La La Land reviews: Emma Stone, Ryan Gosling musical dazzles at Venice Film Festival

La La Land had its world premiere at the Venice Film Festival on Wednesday, and it seems to have sang and danced its way into critics hearts.

The first reviews of the Los Angeles-set musical — the follow-up fromWhiplash director Damien Chazelle — are overwhelmingly positive, with high praise for stars Emma Stone and Ryan Gosling, who play an aspiring actress and jazz musician falling in love as they struggle to make it in Hollywood.

Read on for takes on the film from those who saw it in Venice. Stateside, it’s set for a theatrical release on Dec. 2.

Pete Hammond (Deadline)
“Coming off the promise of the Oscar winning Whiplash, it will be no surprise that writer/director Damien Chazelle is a talented filmmaker, but that movie did not prepare me for the experience of seeing La La Land, his homage to the great screen musicals of French director Jacques Demy as well as MGM’s golden era. But this is too smart a movie maker to just do a simple tribute to a bygone era, his film starring Ryan Gosling and Emma Stone is a gorgeous romantic fever dream of a musical that should hit contemporary audiences right in their sweet spot.  It has been a very long time since we have seen something quite this lyrical, lovely, and most importantly, original on the screen, but at the same time it is a musical that has its feet firmly planted in the real world , even if the one up there on the wide Cinemascope screen is very stylized.”

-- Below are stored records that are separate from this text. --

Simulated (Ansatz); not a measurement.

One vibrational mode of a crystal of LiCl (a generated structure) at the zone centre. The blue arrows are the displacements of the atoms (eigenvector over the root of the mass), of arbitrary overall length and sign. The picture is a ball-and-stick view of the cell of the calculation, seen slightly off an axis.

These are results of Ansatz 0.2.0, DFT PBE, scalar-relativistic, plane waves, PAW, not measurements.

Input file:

Todd McCarthy (The Hollywood Reporter)
“Happily, the two leads are clearly entirely in synch with [Chazelle’s] objectives. Sebastian has a certain gruff impatience and short temper born of creative frustration, but the concern and love he feels for Mia doesn’t take long to well up. Gosling may not be a trained dancer or musician, but his moves are appealingly his own and months of piano practice have given him convincing style on the keyboards. Stone is simply a joy as the eternally aspiring actress it’s hard to believe is being passed over. Emotionally alive and able to shift gears on a dime, Stone is all the more convincing in this context as she has the kind of looks that would have been appealing in any era, particularly the 1930s and 1950s.”

Peter Bradshaw (The Guardian)
“It’s an unapologetically romantic homage to classic movie musicals, splashing its poster-paint energy and dream-chasing optimism on the screen. With no little audacity, La La Land seeks its own place somewhere on a continuum between Singin’ in the Rain and Woody Allen’s Everyone Says I Love You, with a hint of Alan Parker’s Fame for the opening sequence, in which a bunch of young kids with big dreams, symbolically stuck in a traffic jam on the freeway leading to Los Angeles, get out of their cars and stage a big dance number.”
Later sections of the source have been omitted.